ROXBURY, NJ- -Six years ago, the Roxbury town council was barreling toward the annual Memorial Day parade with no idea who would captain the event. None of the usual possible organizers was available.
But the council members eventually identified one prospect: a local service unit manager for the Roxbury/Mount Arlington Girl Scouts. Her name was Christine Houtz, and she’d managed the Girl Scouts for nearly a decade. She’d also made herself familiar to the town officials by volunteering for some of their other events.
As the big day drew closer, Houtz was the last hope for a governing body that needed somebody to take on the months of work and preparation that goes into the Memorial Day extravaganza. When the township approached Houtz, it went right to the point: It was her or nobody.
“I was basically told that if I wasn’t capable of putting that together for them that they didn’t have anyone in mind to basically take my place of organizing it,” Houtz recalled. “I did not think that was fair to our veterans, let alone all the other people of Roxbury Township.”
So Houtz accepted the challenge and led a successful parade, the first of many she would direct on a yearly basis - along with contributing to a myriad of other town events and programs. In recognition for all her work, the council recently presented Houtz with a certificate of appreciation and VFW Post 2833 in Kenvil gave her a “thank you” card.
“There isn’t anything you ask Christine to do that she doesn’t gratefully do,” said Roxbury Township Councilman Bob DeFillippo at the meeting. “She’s a real asset to the community.”
Houtz and her family organize a barbecue for the veterans at the VFW post after each Memorial Day parade. She also builds the balloon arches at the starting point of the annual Roxbury multiple sclerosis (MS) walk, helped run 2012’s “Lace Up for Jake” 5K event, and along with other volunteers, pots plants and places flags along the Landing bridge area for the Beautify Landing project.
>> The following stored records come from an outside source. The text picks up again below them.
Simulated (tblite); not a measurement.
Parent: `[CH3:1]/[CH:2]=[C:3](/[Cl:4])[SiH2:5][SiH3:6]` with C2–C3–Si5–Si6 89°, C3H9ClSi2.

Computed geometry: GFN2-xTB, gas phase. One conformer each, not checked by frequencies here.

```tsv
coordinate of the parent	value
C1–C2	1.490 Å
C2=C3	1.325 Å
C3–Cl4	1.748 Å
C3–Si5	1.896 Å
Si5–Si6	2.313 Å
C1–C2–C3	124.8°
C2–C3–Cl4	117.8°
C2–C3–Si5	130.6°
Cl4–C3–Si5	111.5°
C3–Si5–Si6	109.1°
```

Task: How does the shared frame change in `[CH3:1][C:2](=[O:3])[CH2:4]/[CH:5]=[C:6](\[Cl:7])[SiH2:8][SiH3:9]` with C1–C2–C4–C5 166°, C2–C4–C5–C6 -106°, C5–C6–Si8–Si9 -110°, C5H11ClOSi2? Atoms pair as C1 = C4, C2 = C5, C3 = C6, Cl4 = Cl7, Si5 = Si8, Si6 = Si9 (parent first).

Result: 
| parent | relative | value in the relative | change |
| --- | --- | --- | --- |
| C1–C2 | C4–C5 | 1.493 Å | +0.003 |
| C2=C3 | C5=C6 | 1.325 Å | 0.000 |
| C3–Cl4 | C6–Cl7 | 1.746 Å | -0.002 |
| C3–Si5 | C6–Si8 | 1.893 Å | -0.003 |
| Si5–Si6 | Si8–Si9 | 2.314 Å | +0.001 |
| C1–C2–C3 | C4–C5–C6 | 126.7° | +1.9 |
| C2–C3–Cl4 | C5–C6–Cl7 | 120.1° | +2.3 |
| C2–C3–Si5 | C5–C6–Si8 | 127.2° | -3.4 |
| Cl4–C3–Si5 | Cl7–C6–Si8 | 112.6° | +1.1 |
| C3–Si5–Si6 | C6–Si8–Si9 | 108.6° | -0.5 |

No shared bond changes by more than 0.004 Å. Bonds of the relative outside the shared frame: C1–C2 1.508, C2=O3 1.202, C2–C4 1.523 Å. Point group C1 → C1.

Houtz takes her duties with the parade and the VFW barbecue very seriously because Memorial Day is about respecting more than just the people that served, she said. “A lot of people don’t realize, that yes, you have a man or a woman who goes off into the military and possibly into a war, and sometimes they don’t take into account the families they’ve left at home,” Houtz said.
Houtz’s son served in the Navy as a Blackhawk helicopter mechanic, and while his men went overseas to war, he did not. “But still, to have that going through the back of your head: That your loved one not only could be possibly killed, but what are they doing at different times of day?” Houtz said. “The emotion that it plays on a loved one back home ... People need to take the time also to say thank you to the families that are here.”
Houtz tries her best to thank them at the barbecue with burgers donated from Fuddruckers and hot dogs, salads and baked beans from Bryan’s Luncheonette. She said meeting the veterans, hearing their stories and understanding their feelings, as they cry telling them, makes it all worth it.
She also does it to educate others about the experiences of veterans.
“Our youth needs to hear their stories,” Houtz said. “Some of the youth only understand that Memorial Day is a parade of fun and picnics. We’re trying to remind everyone what the true meaning of that day is.”
That’s what made what happened this spring so tough. The night before the parade, a strong storm approached, promising torrential rains and powerful winds. Houtz spent the evening shifting between checking weather apps and eyeing the forecast on the TV. One of her sons had to intervene to keep her sanity.
“He was banning me from the television because I kept watching and watching,” Houtz said.
Eventually, she was forced to make the difficult decision to cancel the parade. She spent three hours that night calling participants with the news to make sure no one would be caught in the rain the next morning, she said.
Except, it turned out to be a perfectly sunny day. The storm came before daybreak, but blew through quicker than anyone anticipated. Houtz said it was the toughest moment she’s had in her volunteering history.
“It broke my heart to cancel the parade,” Houtz said. “Not only just all the work that was put out in months prior, but to think about all those people that sit on the sidelines cheering on people. Veterans need that. They need to know that people remember, they need to know they have not forgotten. And on that specific day, it’s the moments when you’re standing next to a friend in a hole, or standing next to a friend near a tree, or near a building, and these people are being killed. Memorial Day is all about their friends that were with them that didn’t come home with them.”
Even without the parade, they were still able to host the picnic at the VFW post, and Houtz anticipates getting many more chances to oversee the Memorial Day events in the future.
And when there comes a year where she’s unable to run the parade, Houtz is hoping there will be someone in town with similar values to take charge. “I would hope that ... somebody’s gonna jump up right behind me, and do exactly what I do,” Houtz said. “Because it should not be forgotten.”